Thailand to extend controversial rice intervention for another year

CHIANG MAI (REUTERS) - Thailand has pledged to renew its controversial rice-buying scheme for a third year, defying opposition over a policy that has been blamed forstraining government finances and slashing exports as the grain has piled up in warehouses.

The two-year old programme to pay farmers more for rice than it is worth on international markets has cost Thailand its spot as world’s top exporter and provoked concern at the World Trade Organization.

“We will be continuing with the scheme, with which we aim to go on supporting farmers. At this stage, we see no change in the intervention,” said Commerce Minister Boonsong Teriyapirom, confirming a move that had been widely expected by market participants.

The government has spent 410 billion baht (S$17 billion) in buying paddy since the scheme kicked off in October 2011, and has been looking at measures to stem ballooning losses so far estimated by analysts and industry officials to be at least US$6 billion (S$7.6 billion).

Mr Boonsong added that Bangkok would largely be able to finance the scheme through sales to other governments, avoiding taking out loans for funding.

The government has said it has sold up to 7.3 million tonnes of rice from stocks to foreign governments, including China, Bangladesh and the Philippines. However, all buyers have denied the deals and traders said activity at ports did not suggest big deliveries.

“It is not very surprising as the government is committed to buying rice from farmers and it can’t really go back on that,” said a trader with a Singapore-based grains trading company.

“What this means is for the market is that the scheme will result in more rice stocks piling up in government silos. Other exporters ... will continue to take advantage of Thailand pricing itself out of the market.”

Rival producers such as India and Vietnam, who have stepped into the vacuum caused by the exit of Thai exporters from the market, are watching closely in case Thailand is forced to dump millions of tonnes of rice onto well-supplied global markets, driving down prices.
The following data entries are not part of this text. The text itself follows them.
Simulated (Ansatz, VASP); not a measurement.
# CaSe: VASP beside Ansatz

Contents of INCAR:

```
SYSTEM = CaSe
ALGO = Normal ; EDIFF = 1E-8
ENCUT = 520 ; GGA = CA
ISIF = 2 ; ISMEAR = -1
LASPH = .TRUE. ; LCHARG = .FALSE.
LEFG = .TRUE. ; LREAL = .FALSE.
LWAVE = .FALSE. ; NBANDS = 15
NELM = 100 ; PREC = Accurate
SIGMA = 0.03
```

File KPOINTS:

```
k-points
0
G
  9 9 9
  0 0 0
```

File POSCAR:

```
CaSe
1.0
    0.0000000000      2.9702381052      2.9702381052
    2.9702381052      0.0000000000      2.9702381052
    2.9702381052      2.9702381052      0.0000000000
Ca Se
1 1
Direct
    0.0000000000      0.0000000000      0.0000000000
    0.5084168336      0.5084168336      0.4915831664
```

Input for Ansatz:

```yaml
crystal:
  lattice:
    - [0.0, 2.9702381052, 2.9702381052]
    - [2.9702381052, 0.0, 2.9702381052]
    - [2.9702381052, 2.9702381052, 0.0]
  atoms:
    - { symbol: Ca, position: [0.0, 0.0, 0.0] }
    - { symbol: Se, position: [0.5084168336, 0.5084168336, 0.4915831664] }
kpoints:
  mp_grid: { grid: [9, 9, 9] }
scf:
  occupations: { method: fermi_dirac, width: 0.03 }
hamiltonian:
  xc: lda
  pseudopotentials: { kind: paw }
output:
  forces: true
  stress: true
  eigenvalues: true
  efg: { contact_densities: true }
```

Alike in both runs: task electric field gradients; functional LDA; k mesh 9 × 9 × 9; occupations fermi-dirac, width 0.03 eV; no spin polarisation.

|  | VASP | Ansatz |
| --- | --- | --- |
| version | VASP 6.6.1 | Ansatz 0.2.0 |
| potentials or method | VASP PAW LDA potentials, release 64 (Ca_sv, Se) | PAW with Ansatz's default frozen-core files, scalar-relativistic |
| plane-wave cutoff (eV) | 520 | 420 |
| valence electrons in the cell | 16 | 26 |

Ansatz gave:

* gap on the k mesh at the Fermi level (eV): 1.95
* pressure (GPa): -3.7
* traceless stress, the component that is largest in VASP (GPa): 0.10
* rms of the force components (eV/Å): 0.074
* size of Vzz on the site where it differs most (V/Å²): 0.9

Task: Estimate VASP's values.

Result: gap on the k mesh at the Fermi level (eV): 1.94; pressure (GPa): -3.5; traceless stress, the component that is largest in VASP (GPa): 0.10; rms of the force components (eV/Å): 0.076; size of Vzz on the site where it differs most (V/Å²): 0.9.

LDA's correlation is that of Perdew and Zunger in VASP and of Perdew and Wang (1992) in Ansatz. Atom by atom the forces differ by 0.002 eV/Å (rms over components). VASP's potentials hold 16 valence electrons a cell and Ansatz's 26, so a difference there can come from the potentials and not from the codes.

Thailand pays farmers 15,000 baht a tonne of paddy, or around 50 percent above market prices, pushing Thai export prices for common grade white rice to US$550 a tonne, or around US$170 per tonne higher than the offers from India, Vietnam and Pakistan.

Uncompetitively high prices cut Thai exports sharply to 6.9 million tonnes in 2012, well below a record 10.6 million tonnes in 2011.

India has taken No.1 spot as the world’s biggest rice exporter from Thailand for the first time since 1983, with 10.2 million tonnes in 2012.

Vietnam stayed as the second-biggest exporter with 7.7 million tonnes, with Thailand relegated to third position.